Alger Hiss Released From Prison (1954)


On November 27, 1954, Alger Hiss was released from prison after serving 44 months for perjury stemming from a case where he was accused of being a Soviet spy.

Alger Hiss was born in Baltimore, Maryland, and graduated from Johns Hopkins University and Harvard Law School. Hiss worked with future Supreme Court Justice Felix Frankfurter and became secretary for Supreme Court Justice Oliver Wendell Holmes. Hiss later joined law firms in Boston and New York. In 1933, Hiss left private practice and entered the public sector as an attorney with the Agricultural Adjustment Administration, a New Deal program set up by President Franklin Roosevelt to assist farmers hurt through the Great Depression.

Hiss went on to work in the Justice Department as a special assistant to the Solicitor General, in the State Department as a special assistant to the Assistant Secretary of State, and as a member of the U.S. delegation to the 1945 Yalta Conference where the “Big Three” (e.g. President Franklin Roosevelt, Soviet Premier Joseph Stalin, and Britain’s Prime Minister Winston Churchill) met to develop a strategy to defeat Hitler, create new boundaries in post World War II Europe, and set up the United Nations. Hiss later served as Secretary-General of the United Nations Conference on International Organization, Director of the Office of Special Political Affairs, and other government roles. In short, Alger Hiss worked in many influential roles throughout the federal government.

In August 1948, Whittaker Chambers, a senior editor at Time magazine and self-proclaimed former Communist Party member, testified before Congress at the House Committee on Un-American Activities that Alger Hiss had been a Soviet spy and member of the Communist Party while Hiss worked for the federal government. Hiss denied all the allegations and filed a defamation lawsuit against Chambers. However, the injury had been done to Hiss and he was indicted by a grand jury.

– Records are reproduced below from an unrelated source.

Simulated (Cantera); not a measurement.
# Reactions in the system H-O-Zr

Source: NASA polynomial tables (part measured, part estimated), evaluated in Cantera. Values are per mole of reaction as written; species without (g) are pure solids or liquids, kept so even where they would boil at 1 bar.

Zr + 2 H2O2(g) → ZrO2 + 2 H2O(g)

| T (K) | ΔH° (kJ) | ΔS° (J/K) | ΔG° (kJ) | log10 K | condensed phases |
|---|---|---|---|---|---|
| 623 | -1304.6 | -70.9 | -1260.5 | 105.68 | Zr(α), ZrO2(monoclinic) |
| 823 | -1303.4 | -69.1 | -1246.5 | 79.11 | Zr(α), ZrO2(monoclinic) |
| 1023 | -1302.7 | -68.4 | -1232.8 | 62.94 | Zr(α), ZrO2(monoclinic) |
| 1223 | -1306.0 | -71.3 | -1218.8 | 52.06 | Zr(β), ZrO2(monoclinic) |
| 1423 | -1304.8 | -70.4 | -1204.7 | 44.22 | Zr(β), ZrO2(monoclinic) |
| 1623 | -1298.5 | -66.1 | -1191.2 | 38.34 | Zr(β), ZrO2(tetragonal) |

The Hiss-Chambers issue quickly became a hot topic in America, but President Truman publicly dismissed the case as a “red herring.” Truman stated that the Hiss case was unsubstantiated and simply roused people’s fears of McCarthyism in a Cold-War atmosphere.

Hiss’ first trial resulted in a mistrial. So, Hiss was tried a second time. Hiss was subsequently convicted of perjury in his second trial and sentenced to five years in jail in which he eventually served 44 months. Hiss was released from jail on this day, November 27, 1954.

Whittaker Chambers’ testimony during the Hiss trials was inconclusive at best, as he changed his story several times. Chambers had also committed perjury during his testimony against Hiss, but Chambers was not prosecuted because he was one of the government’s main witnesses.

In 1992, Russian historian, Dmitry A. Volkogonov, stated that Hiss was not a Russian spy. Volkogonov reviewed an extensive collection of official Russian government documents with information on Soviet intelligence operations, including military and KGB files, and found no proof of Hiss’ involvement with the Communist Party.